An Idaho sky so opaquely blue it looks like wet latex paint. Two small figures running from one end of a field to the other, taking their time, proceeding at a pace more appropriate to clouds or boats than limbs-a-flailing humans. Cut to a medium shot than pans quickly to follow a gangly pastor with two-tone-fade glasses. Cut to a fat, mustachioed assassin in sunglasses and sun-hat chasing him. Then, a white-and-blue Pontiac Trans-Am comes a-roaring and mows down the pursuer. The pastor jumps in through the passenger-side window thread-the-needle style and the Pontiac tears down the highway. An ad hoc partnership is formed, the kind of unlikely 100-minute friendship that movies are so good at setting up.
Thunderbolt (Clint Eastwood) and Lightfoot (Jeff Bridges) have nothing in common except their taste for flamboyant polyester outfits that, already in 1974, looked like a parody of 1970s fashion. Michael Cimino’s debut feature offers less in the way of compelling narrative or emotional resonance than it does a sartorial and psycho-social time-capsule. Eastwood’s intricately patterned shirt has lapels so big it looks like he’s got a seagull wrapped around his neck. Bridges wears optical-illusion-inducing patterns also, plus white bellbottoms so tight at the crotch that you almost feel your own circulation being cut off (when he later changes into black leather bellbottoms, there is no improvement).
Thunderbolt and Lightfoot represent both a clash of generations (Eastwood being of the “you are what you do” school of craftsman’s-pride professional burglars while Bridges is just a reckless opportunist) and a repressed homosocial layer of the vulgar American psyche. Costumes play a part in this, pastor-disguised Eastwood stripping off his jacket to reveal a strapped-on shirtfront and detachable collar as he binds himself to a tree with a leather belt and jerks his shoulder back into place with a cathartic grunt. Bridges later dons a wig and a dress (“Don’t forget to shave!” taunt his accomplices) to seduce a lonely security guard. This rent-a-cop character has been introduced to us through an anecdote told by Eastwood’s foundry co-worker in which said co-worker went to shake hands with the security guard but quickly slipped his “pecker” into the guy’s outstretched hand instead, freaking him out. The unlikely mechanics of this scenario aside, why does Eastwood not even flinch at this ribald story? Did adult men regularly play these kinds of pranks on each other in the 1970s? Have we forgotten how casually genitals were introduced into everyday interactions in this hypo-inhibited period in our recent past?

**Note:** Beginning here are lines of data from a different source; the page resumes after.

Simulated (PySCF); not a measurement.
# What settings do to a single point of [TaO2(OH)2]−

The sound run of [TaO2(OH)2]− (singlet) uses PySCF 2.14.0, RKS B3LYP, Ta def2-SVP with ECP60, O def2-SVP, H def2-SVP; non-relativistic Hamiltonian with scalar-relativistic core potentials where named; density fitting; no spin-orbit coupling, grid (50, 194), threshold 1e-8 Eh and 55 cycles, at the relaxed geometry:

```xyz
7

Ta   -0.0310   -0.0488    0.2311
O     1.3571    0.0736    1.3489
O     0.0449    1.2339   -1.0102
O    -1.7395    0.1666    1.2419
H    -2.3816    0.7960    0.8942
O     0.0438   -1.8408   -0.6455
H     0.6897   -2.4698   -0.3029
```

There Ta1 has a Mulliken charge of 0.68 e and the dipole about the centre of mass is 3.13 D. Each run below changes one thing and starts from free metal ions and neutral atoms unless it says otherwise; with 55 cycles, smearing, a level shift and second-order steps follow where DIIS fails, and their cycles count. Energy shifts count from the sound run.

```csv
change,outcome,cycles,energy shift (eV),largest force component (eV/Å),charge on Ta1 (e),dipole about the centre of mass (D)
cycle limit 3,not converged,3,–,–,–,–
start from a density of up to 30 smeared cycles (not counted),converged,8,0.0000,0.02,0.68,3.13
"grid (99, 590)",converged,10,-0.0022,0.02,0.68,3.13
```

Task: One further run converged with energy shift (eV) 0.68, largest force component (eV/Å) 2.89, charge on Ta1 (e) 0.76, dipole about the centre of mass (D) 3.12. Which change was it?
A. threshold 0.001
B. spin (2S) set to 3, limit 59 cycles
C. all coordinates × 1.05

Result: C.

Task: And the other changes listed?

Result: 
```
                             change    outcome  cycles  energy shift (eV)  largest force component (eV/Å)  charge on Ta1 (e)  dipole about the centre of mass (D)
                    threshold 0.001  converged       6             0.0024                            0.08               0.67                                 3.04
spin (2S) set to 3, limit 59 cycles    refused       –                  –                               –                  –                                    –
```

The past looms large in Thunderbolt and Lightfoot in the form of incessant nostalgia for a more comprehensible America. From the first verse of the film’s Paul Williams-penned theme song (“Countryside’s changed so much I’d surely end up lost”) to the central plot element of the old, inexplicably vanished one-room schoolhouse, “progress” is a disrupting, disorientating force. The 1841-built schoolhouse has been moved and now has a plaque boasting that it “evokes a vision of a disappeared America,” with tourists inside marveling at the kerosene lamps. The very fact that Thunderbolt and his two former accomplices decide to pull off exactly the same heist they performed five years ago is a further sign that all they want to do is relive the past. And when Lightfoot frames his life of crime in entrepreneurial terms (“I don’t think of us as criminals, you know? I think we did a good job”), is it out of wistfulness for a pre-recession America where there were jobs aplenty and socially justifying your existence was at least a little bit less of a struggle?
T&L is clearly a genre movie, but what genre? Sort of a Bonnie and Clyde-style dropout drifter movie turns into a heist procedural an hour in, with a safe-break reminiscent of Michael Mann’s masterly and significantly more pornographically photographed Thief; Eastwood and accomplice bring a 20mm anti-aircraft gun into the bank and shell their way through the vault’s wall, finesse be damned.
In a movie with no shortage of gratuitously obscene images, two stand out. The first is an Idaho hick who gives the boys a ride only to suddenly lose his mind, pull over, open a trunk filled with rabbits, and start blasting them with a shotgun fish-in-a-barrel style. The second is a teenage couple interrupted mid-secretive-coitus and tied and gagged while the burglars interrogate their banker-dad. Cops find the terrorized adolescents bound together with him still inside her, flashlights in their deer-in-headlights eyes exposing permanently destroyed innocence and indelible trauma.